Thursday, February 28, 2008

This is me....

"There is only one way to happiness and that is to cease worrying about things which are beyond the power of our will."





I would like to wish myself a happy anniversary! Today, marks exactly 1 month since i've started running again. You may wonder...where is she running, to what, to whom? Does she ever stop running? Well, the simple answer is no. The more complex answer is why would i want to stop? I don't run to or from anything. I just run. If there is such a thing as a runners high, i suppose i feel that too. Running, gives me strength. Sure, it makes my legs look 100% better than it did last month. Sure, when i finish a 4 mile run, i have a big smile on my face, even though i can hardly breathe! But, its more than that. It's almost spiritual in a way. It gives me what i need to start my day and then my day is just that much better. Maybe, i am chasing a distant dream but isn't that a good thing? Dreams and fantasies and thoughts always somehow make me feel as though i am a part of a bigger, brighter more loving world.

Saturday, is March 1st. Start of the first ever global juice feast!! It's extremely exciting and inspirational to say the least. As i have written here i was all set to start exactly at the stroke of midnight. I purchased all the recommended supplements, put aside some money for the first month and spruced up my Breville and it stands ready and waiting. Thing is, i'm not quite ready. Somehow, in the last month i felt a pull, not towards juice feasting but away from it, the total opposite. Eating! Yep, plain and simple i like to eat. I enjoy the tastes and textures, the colors, smells, the sweetness and the savory. So, what i have decided is possibly juicing 2X a day and have 1 raw meal. This may work, this may not work. I simply do not know! It's really all kind of a big experiment to see what works exactly right just for you!!!!

Well, maybe not exactly right, it may never be exactly 100% right, but your body will lead you the right way. I'd like to quote a friend here if i may! Her name is Dee and i am sure many of you know her, she's terrific by the way!

"You all have it in you, it’s just a matter of whether or not you have the cohones to bust it out, embrace it, love it, smother it, and never let it go. The possibilities of what you can become are endless, but nobody can make those possibilities a reality but you. You owe it to yourself to at least try, I promise it will be hard, and I promise it’ll get harder before it gets easier, but I also promise that you will never, ever, not even for one moment, regret it. You may ask, ‘what’s there to gain/lose?’ and that’s just it, everything. Isn’t that worth it?"

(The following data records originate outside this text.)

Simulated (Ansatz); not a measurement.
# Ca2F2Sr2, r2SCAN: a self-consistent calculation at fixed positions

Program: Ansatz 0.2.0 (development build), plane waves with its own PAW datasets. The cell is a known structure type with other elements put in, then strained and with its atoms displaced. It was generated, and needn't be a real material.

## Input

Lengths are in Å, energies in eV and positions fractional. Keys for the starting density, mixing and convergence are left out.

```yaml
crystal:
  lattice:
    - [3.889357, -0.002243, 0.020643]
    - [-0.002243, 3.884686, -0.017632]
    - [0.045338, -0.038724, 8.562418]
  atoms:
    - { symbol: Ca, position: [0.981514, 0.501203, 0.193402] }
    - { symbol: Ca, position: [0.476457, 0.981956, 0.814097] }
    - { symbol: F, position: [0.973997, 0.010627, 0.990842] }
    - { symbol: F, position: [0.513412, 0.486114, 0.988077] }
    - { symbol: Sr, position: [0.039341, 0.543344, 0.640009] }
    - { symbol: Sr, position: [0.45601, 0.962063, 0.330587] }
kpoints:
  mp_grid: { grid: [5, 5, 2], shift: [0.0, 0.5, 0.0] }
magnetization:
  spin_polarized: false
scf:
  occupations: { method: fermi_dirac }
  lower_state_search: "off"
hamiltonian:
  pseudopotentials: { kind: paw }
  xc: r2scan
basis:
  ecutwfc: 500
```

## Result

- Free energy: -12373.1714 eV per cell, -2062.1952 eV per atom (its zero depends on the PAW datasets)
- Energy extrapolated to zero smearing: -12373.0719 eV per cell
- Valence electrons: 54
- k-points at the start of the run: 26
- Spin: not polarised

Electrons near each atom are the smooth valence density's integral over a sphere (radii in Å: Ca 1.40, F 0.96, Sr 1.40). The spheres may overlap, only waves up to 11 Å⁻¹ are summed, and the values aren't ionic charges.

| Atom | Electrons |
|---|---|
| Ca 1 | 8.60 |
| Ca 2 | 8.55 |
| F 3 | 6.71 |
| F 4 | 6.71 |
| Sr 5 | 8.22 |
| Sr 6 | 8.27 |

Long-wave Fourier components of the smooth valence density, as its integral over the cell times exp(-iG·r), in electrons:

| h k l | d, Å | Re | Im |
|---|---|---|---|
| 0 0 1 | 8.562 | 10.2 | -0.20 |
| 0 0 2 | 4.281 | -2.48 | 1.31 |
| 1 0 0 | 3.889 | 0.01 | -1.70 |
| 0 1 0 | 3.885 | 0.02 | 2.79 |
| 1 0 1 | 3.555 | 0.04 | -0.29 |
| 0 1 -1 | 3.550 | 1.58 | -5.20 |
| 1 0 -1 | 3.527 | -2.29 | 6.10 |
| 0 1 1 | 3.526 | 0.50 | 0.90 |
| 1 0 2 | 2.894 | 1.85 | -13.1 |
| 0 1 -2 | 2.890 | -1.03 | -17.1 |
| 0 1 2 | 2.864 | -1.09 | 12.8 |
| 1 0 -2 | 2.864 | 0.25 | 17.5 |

So, thats my decision. I hope everybody here understands and supports me! Somehow, i am worried that i am disappointing everybody, but most of all i feel like i am disappointing myself. I almost feel like a failure but then....i read the words of a friend who never ever complains! Never! And, she may have some things to complain about once in a while. It's her positivity that makes me realize that my decision is the right thing for me!

I love life, i really do! There's so much to learn and i want to soak it all up. There will always be another global juice feast right??